The playgrounds of today do not look like the playgrounds that I played on, when I ran around with my jacket unzipped and in blissful ignorance of the fact that I would one day have more conversations with Time Warner Cable than with my parents. Gone are the monkey bars, the jungle gyms, the pieces of metal welded together in the shape of something that was at the same time a slide and a medieval torture device. No longer can children test their courage and their parents’ coronary strength by climbing to the summit of iron structures, where one slip would send a child pinballing down to an unforgiving concrete surface in an indifferent universe.
Playgrounds today are made of single pieces of plastic, their summits so low that children can eat on them without having to sit on telephone books—not that there are any telephone books left to sit on. The concrete ground has been supplanted by rubber foam, and the swings are allowed a maximum swing of five degrees in either direction, and even that much requires clearance from air traffic control.

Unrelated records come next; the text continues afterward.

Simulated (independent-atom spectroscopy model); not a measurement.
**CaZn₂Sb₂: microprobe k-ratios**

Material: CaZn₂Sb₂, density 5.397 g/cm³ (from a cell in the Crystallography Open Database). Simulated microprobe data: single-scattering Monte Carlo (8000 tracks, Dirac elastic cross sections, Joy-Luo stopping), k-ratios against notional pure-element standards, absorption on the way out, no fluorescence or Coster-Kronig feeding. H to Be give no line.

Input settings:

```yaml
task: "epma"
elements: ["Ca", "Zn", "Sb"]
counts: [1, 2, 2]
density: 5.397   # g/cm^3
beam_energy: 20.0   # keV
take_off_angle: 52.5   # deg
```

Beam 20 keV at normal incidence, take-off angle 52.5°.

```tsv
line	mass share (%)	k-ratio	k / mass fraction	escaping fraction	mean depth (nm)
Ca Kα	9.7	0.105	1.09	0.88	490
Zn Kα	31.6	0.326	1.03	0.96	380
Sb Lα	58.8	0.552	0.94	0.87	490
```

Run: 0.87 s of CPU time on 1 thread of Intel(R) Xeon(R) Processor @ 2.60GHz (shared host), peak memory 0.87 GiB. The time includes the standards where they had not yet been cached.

Look hard and you will see the city of wood and metal that once was there. See the tiered wooden maze with splinters and exposed nails. Run your hand over the rubber ground, and you will feel the sea of pebbles that once washed over Velcro sneakers, and drove little rocks into the soles of little feet as those feet dropped from the monkey bars. Sniff the air, and you will smell the charred pieces of wood that littered the playground, with which the children would draw pictures of bison and of teachers they despised, just like their ancestors did on cave walls some 40,000 years ago.
And along the perimeter of the southeastern quadrant lay a line of giant rubber tires, each one the width of three children, or one and a half of the children we have today. The tires had been implanted into the pebbled earth on their sides, forming a tunnel that the children could crawl through, and catch their Champion sweatshirts and scratch their rosy cheeks on the wires that protruded from the tires as a testament to the thousands of miles that those tires had traveled before being retired to the playground where they could bring joy to all children.
Crawl through that tunnel of tires. You are led to a three-story rusty metal cylinder in the shape of rocket. Children climb up to the top of it with only cold metal rungs to keep them from falling to death or paralysis. At the top of the rocket there is the opening to another tunnel. This tunnel is horizontal and is made of the same wooden planks as the charred and splintery maze. In that tunnel three stories above the world, a boy can meditate on what it means to be young, and dream of one day having a television in his room.
Listen! Hear the cries of a child who slipped off a giant metal sea horse placed on a spring. The child split his lip when he hit the pebbles, and he leaves a trail of blood as he is led to the nurse’s office. The other children observe a moment of silence out of respect for their fallen comrade, and after that moment go back to their wanton cruelty.
Here, in this playground whose spirit will not leave, is where blood was spilled and teeth were lost, knees scraped and ankles sprained, skin pierced and lockjaw contracted. And where heroes were born.